Interviews, insight & analysis on digital media & marketing

James Clifton

Brand purpose x brand bonds = brand value

By James Clifton, CEO of Mission Group

At Mission Group, we have long been advocates of brand purpose as an organising rationale for our clients.

Recently, we’ve seen some new Purpose evangelists join our ranks. The Worldwide Economic Forum (the Davos folks), the UK Institute of Directors and the US Business Roundtable all now advocate a broader stakeholder definition of business rather than just a shareholder perspective. It’s not just altruism, it’s a deep-seated conviction that Purpose drives brand value.

Now, we have proof.

A new study released by US-based Zeno Group, shows global consumers four to six times more likely to trust, buy, champion and protect companies with a strong purpose over those with a weak one (or none at all). And that customer sentiment feeds right through to enterprise value. The study spanned eight countries (including the UK and US), seventy-five brands and 8,000 consumers covering multiple generations.

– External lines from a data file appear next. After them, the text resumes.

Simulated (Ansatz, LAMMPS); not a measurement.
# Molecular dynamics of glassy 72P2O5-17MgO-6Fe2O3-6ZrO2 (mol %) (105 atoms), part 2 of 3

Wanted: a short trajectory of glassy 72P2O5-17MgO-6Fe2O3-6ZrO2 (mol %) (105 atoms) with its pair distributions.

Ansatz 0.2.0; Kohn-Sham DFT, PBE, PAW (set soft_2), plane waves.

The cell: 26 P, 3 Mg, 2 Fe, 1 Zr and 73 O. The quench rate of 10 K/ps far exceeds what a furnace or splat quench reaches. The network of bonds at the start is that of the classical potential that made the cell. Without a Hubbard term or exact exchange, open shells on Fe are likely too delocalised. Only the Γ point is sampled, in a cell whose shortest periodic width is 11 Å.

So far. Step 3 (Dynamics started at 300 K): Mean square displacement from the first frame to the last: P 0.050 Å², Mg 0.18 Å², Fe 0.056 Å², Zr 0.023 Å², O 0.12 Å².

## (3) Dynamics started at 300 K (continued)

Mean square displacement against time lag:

Of course, claiming to have a purpose and actually delivering it are very different things. While 94% of consumers believed a strong purpose important, only 37% felt companies actually had a clear and strong one.

A key factor in delivering purpose credibly was a brand leader walking the talk, not just paying lip service to it. Leaders need to embody a brand’s purpose personally and communicate that fervour throughout the organisation. Think Sir Richard Branson, Jo Malone, or Elon Musk, personally living the brand’s ethos publicly.

But you can’t just let the boss do all the heavy lifting. Purpose needs to bleed through your entire organisation and culture. From supply chain management to the hiring policy. From R&D to packaging. From where you get your power to how you recycle your waste. And the same principle applies to every touchpoint on the customer experience journey. You’re only ever as good as your weakest link, so you need to ensure everyone, everywhere is delivering the brand purpose 24/7. Think of purpose as the magnet that gets all the iron filings facing the same way.

My favourite example is Ritz Carlton hotel group where “the genuine care and comfort of our guests is our highest mission”. Every single employee is empowered to spend up to $2,000 to create a ‘wow’ moment or resolve an incident for a guest without asking for approval. Every single one. That’s purpose made tangible.

Tempted to take a short cut to signal purpose, brands can resort to social media to champion a new initiative (ESG being a current favourite). But, if what’s behind the curtain is way off target, social media can prove fatal. Customers have a knack of finding the stuff you thought invisible and dragging it into the light, where social media only amplifies the pain. Ideally, communications should follow purpose deliverables: do then tell, not the other way round.

Customers actively favour brands whose purpose they know and identify with, advocating their support to others. But their displeasure can be brutal: 76% of consumers had taken punitive action against a brand whom they disagreed with.

As much as the Zeno study is a game-changer for us purpose disciples, there’s still a variable missing in the equation that translates brand purpose into brand value. And that is brand bonds.

These bonds – feelings of closeness, preference or identification with a brand – are the levers driving the results reported above.

A bond can be as simple as a latent preference for Coke over Pepsi, or as deep as driving an extra 10 miles to shop at a Whole Foods. A bond can be the feeling of comfort you get trusting your healthcare to Bupa or the thrill of going back to a Disney resort for your family vacation, despite the premium asked.  Respected and nurtured, these bonds often last a lifetime and are the mechanism by which preference, loyalty, advocacy and trust manifest as tangible value.

It’s these individual behaviours, millions of them, large and small, that translate a brand’s potency into measurable, real-world results.  So, it’s worth brand managers spending time really thinking about them deeply: how to craft them, encourage them, develop them and leverage them to make your brand even stronger.

Despite the past year’s challenges, I’m more optimistic than ever that we finally understand how to turn brand purpose into real brand value, through the medium of brand bonds.

Which means the future just got even more valuable.